I was turning my motor to generate regen current and the Odrive abruptly died. Now the power LED lights up, but no one’s home.
I thought (from reading posts on this forum) that the Odrive was able to defend itself against this kind of thing. In fact someone explicitly said that killing an Odrive this way shouldn’t be possible.
The Odrive is powered from a 48V power supply and dumping the power into a 2 Ohm braking resistor. There were no ground loops that I could see. The power supply is set to trip out on overvoltage, and the Odrive never complained about voltage errors in any case.
I have four confounding factors/theories as to what went wrong:
Sharp accelerations:
What I was testing was sudden, sharp accelerations of the motor (needed for my application.) So the motor was going from stationary to high speed, very suddenly. Is that by itself something that the ODrive just isn’t able to handle? (It’s a 14 pole motor and has never been anywhere near the Odrive’s speed limit.)
Firmware mods:
I’ve modified the firmware running on the ODrive.
Now I’m positive that I wasn’t doing anything to interfere with the workings of the actual control loop. All my edits do is alter the value of the torque setpoint in Controller::update
, and in fact when the Odrive died the torque was being set to 0. Everything is done in it’s own low priority thread and only touches variables that I’ve created myself.
But is it possible that I could have, for eg, somehow slowed down the Odrive’s mainloop enough that something went catastrophically wrong? (I have done things that slowed it down too much before, and all I got was DEADLINE_MISSED errors. The code I was running when it died had no such errors.)
Encoder slip:
It’s possible, though I’m not at all sure that this actually happened, that the diametric magnet used by the encoder could have been slipping on the motor shaft when the acceleration was sudden enough. Could that have caused the Odrive to phase the windings at the wrong time, and dump too much power into vbus that way?

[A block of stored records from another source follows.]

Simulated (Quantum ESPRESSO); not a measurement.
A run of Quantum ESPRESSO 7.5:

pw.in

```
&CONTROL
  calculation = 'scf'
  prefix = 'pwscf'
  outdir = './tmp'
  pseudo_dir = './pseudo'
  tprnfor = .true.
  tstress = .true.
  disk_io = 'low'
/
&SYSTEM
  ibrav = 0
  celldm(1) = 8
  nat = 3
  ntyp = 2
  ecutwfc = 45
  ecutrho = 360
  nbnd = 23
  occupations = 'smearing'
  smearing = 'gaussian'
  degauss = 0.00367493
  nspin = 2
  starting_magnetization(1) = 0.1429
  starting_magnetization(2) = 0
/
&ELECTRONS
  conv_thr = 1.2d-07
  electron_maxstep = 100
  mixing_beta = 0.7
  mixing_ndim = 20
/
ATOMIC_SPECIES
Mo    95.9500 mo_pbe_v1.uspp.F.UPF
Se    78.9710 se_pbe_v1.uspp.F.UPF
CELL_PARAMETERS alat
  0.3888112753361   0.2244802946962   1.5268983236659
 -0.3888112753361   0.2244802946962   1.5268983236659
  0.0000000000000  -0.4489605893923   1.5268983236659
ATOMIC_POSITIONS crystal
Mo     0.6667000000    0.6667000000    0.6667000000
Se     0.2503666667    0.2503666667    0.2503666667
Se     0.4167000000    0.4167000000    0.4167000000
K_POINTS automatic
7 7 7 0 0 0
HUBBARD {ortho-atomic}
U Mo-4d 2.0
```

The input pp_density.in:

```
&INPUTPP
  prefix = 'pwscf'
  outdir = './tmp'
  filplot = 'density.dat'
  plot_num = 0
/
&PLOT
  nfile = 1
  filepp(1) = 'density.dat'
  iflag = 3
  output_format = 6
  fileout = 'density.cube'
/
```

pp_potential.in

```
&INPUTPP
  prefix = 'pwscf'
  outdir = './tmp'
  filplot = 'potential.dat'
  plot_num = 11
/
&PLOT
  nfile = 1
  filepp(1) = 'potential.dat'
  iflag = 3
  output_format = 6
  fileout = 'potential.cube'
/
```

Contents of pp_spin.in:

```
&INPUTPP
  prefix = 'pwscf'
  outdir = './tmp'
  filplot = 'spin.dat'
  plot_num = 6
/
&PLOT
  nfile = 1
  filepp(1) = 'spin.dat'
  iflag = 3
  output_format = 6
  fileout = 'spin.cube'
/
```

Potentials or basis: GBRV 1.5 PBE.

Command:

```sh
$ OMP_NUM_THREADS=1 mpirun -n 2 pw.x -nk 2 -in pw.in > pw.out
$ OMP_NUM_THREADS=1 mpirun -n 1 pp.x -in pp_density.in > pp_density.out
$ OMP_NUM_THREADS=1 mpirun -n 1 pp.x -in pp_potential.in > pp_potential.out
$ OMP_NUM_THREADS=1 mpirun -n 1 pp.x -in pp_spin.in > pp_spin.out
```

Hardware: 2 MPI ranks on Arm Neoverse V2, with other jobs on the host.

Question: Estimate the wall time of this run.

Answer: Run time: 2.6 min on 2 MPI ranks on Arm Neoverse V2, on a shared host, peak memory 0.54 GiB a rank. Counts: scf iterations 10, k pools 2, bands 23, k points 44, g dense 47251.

Unreliable brake resistor FETs:
It’s also possible that the FETs driving the braking resistor were damaged. Previously I’d been using a far too low value resistor, and was getting CURRENT_LIMIT_VIOLATION errors.
On replacing the resistor with a 2 Ohm one, the CURRENT_LIMIT_VIOLATION errors “retreated”. I could still get them, but I had to accelerate the motor more sharply in order to do so. It was in testing this (with the torque set conscientiously to 0) that I killed the board.
I don’t know enough about FET failure modes, but is it possible that one of them became intermittent or “sticky”, so that it stayed closed when it should have been open, and the regen power went into vbus?
Opinions needed!
I am probably going to buy another Odrive, but it would be nice to know what went wrong so I don’t immediately fry the new one as well.
Need advice from the pros. Which of these do you think was most likely? Or are they all wrong and it was something else?